Staying on Topic
Published in Mar-Apr 2020
What does a $120,000 banana that is duct-taped to a wall, have do with your brand here in Pakistan? The short answer is: it doesn’t matter. Just slap on your logo and climb on to the trend bandwagon, lest you miss out the golden opportunity to be featured on Khalid Alvi Marketing Next.
Welcome to 2020. As far as branding and communication go, it is pretty much a scene right out of a post-apocalyptic movie. Large legacy players are being outwitted and outsmarted by rebellious upstarts. The signal-to-noise ratio is abysmal, and if by chance you have something worthwhile to say, the attention span of your audience is that of a gnat. One silly Facebook post can either make you the hero-of-the-day or get a fatwa assigned against you.

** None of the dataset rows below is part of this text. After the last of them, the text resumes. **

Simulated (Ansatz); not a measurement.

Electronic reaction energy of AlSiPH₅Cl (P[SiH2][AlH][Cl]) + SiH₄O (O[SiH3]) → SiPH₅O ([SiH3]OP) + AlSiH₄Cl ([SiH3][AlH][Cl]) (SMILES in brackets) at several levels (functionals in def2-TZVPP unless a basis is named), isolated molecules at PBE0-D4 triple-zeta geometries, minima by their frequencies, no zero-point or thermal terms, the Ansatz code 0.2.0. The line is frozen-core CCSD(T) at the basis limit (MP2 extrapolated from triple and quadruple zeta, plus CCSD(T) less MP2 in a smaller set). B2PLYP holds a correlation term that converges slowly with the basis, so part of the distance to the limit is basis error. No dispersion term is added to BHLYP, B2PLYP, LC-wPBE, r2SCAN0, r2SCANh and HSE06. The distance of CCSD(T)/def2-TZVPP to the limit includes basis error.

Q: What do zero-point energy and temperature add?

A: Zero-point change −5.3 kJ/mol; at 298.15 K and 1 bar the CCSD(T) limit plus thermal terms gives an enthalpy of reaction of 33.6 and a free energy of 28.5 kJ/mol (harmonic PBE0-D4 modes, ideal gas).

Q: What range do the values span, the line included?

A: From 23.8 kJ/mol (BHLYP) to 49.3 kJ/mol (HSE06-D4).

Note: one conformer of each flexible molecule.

In this dog-eat-dog world, brands, while scrambling to hold on to their long-term plans must recognise the very real threat of being rendered irrelevant by their fickle audience. When pig emojis can command a better engagement than your close-to-crore-rupee productions, you begin to feel shaky about enduring branding convictions. So even if you are working at the awareness and brand-building level of the funnel, you still have to contend with the ground reality that topical and moment marketing is actually a thing. They have not quite written the guidebook yet, but here are some lessons that we have learnt at Ishtehari in terms of this particular vein of communication:
1. Put Conviction in the Concept
Nothing is sadder than a brand jumping on topical content out of peer pressure. Decide whether you will be among those brands that have an opinion on current affairs and pop culture or not. Imagine a spectrum where one end is extremely conversational (think Amul or Fevicol) and the other where you are only sticking to your pre-meditated messaging (pretty much sanitised FMCG brands with global restrictions). You can choose to position your brand anywhere in the middle as well, but it needs to be deliberate.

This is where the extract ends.